With your dads buns there's not a bad one in the bunch and some of them will be worth a significant price so they should be protected and insured. Don't store them in a zip up lined pouch or in their holsters if they have them. You can go to the sporting goods store to get silicone impregnated gun sleeves for about $5 which work well but I feel the best bet if you have room is upright in a wire pistol rack, in a humidity controlled safe. None of this is too elaborate or expensive, a 4 pistol wire rack is about $30 and a large dessicant pack about $15.

You have a list of some great guns there but most of them will need a little more information posted and pictures if you can. The Model 41 Smith is a highly desireable gun and is the cadillac of .22 pistols. I use mine for hunting and plinking but they are just as well suited for local pistol leagues.
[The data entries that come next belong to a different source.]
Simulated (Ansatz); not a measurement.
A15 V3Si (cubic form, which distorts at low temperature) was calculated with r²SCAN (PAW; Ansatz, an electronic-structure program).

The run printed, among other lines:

Any Colt Single Action revolver is worth a lot of money and can be anything from brand new to over 100 years old. They are fantastic pistols and worth anywhere from $600 to $30,000+.

The Model 18, 29 & 14 are some of the best revolvers ever made, value will be based on condition and age will be based on serial number.

I'm most intrigued by the Smith 22 long rifle. You can have anything there from a great pistol to the holy grail of revolver collectors, very hard to say based on what you provided.

Sorry to here about your loss, preserving your dad's legacy is one of the best ways you can stay close to him.

SaxonPig
February 4, 2011, 05:20 PM
Not enough info for detailed analysis. There are various "S&W 22s" and is it a Model 29-2 or 29-3 or some other? Barrel lengths affect value as does age.

All sound like good quality guns.

Colt Smith
February 4, 2011, 06:39 PM
Very sorry to hear about your loss. If that list is what was left after the others took the good stuff I wonder what pieces they chose. You have some nice guns there. The details about the specific models or their monetary value is not so important. They were a piece of your dad. Symbols of the ideals he believed in and the way he lived his life. They should be preserved well and treated with the respect and affection your dad probably had for them. My dad is still with me and I tease him all the time about getting his guns when he goes. But he knows I could buy any or all of the guns he has now for myself if I wanted. But my dad and I share a lot of the same ideas about a great many things, one of which is an interest in and respect for firearms. I love my dad dearly. When the sad day comes that I lose him, the guns he leaves me will only be a reminder to me of what a truly great man and dear friend he was to me.

Jim Watson
February 4, 2011, 06:45 PM
My condolences for the passing of your Father.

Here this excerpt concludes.